Me and my simple questions: Can I do this in FPGA?

Altera_Forum · ‎12-05-2015

Hi dear Altera friends. Sorry for the simple questions, i'm a beginner. My FPGA is DE1-SoC University, i'm learning how to use it.

My question today is the following one:

Until now, with the help of the student material of Altera, I have learn how to implement simple circuits, ALU and registers. Now, Is it possible to implement in hardware complicated equations? Like 1 divided by a a big number, or square roots, I mean, to work with real numbers like 0.0031416 and so on?

I know how to do this either in C and Assembler, but I don't know if this is possible to do in FPGA and VHDL.

A senior friend told me, this is not possible to do in VHDL, he said I have to make of use ARM chip in my FPGA and program it fon C, since FPGA and VHDL alone is not able to perform such of calculations.

What can you say about this?

Example:

http://www.alteraforum.com/forum/attachment.php?attachmentid=11555&stc=1

Altera_Forum · ‎12-05-2015

Your friend doesnt know much. Altera provides floating point cores to do floating point arithmatic. https://www.altera.com/content/dam/altera-www/global/en_us/pdfs/literature/ug/ug_altfp_mfug.pdf

While you wouldnt be using much VHDL, you are designing a circuit. The VHDL would just glue the cores together.

But floating point in FPGA does have it's issues - it has high resource usage and high latency. If you have a constant data stream then the FPGA can process far more than a processor could handle (it can do it in real time - you basically build a custom co-processor). But if it's just a few calculations then it's probably easier to let an arm do the work.

So the answer is "Yes it can do it". But you will need to think seriously about how to implement it.
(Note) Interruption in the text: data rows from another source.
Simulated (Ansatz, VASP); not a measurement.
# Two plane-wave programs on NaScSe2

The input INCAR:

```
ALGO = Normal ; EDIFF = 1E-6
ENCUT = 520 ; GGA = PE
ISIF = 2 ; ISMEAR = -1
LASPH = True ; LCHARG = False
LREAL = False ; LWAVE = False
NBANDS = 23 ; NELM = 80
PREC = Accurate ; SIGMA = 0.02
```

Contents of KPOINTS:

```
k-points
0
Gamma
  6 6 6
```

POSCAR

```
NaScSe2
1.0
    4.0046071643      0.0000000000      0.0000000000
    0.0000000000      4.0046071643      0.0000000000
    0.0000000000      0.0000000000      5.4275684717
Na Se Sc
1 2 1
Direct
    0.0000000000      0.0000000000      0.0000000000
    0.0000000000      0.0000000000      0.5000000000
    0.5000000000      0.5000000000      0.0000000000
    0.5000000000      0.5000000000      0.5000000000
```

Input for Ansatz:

Altera_Forum · ‎12-05-2015

Tricky right. You can

But your equation can be more optimized to parallel computation) and should be rewritten as you compute power. it depends how data stream come

You have to use floating point cause you need exponent and logarithm or you can build your own for integer data type or fixedpoint

Altera_Forum · ‎12-05-2015

y**x = 2**(x*log2 y) if y > 0.

avoid division and use rational approach 1/x = x**(-1) = 2**(-log2 x) , x>0.

You can rewrite your equation fully in 2**x and log2 x function.

if you need to compute sum the problem of accuracy still exists. you have to remember if you will add unsorted floating-point. Does it take place in FPGA?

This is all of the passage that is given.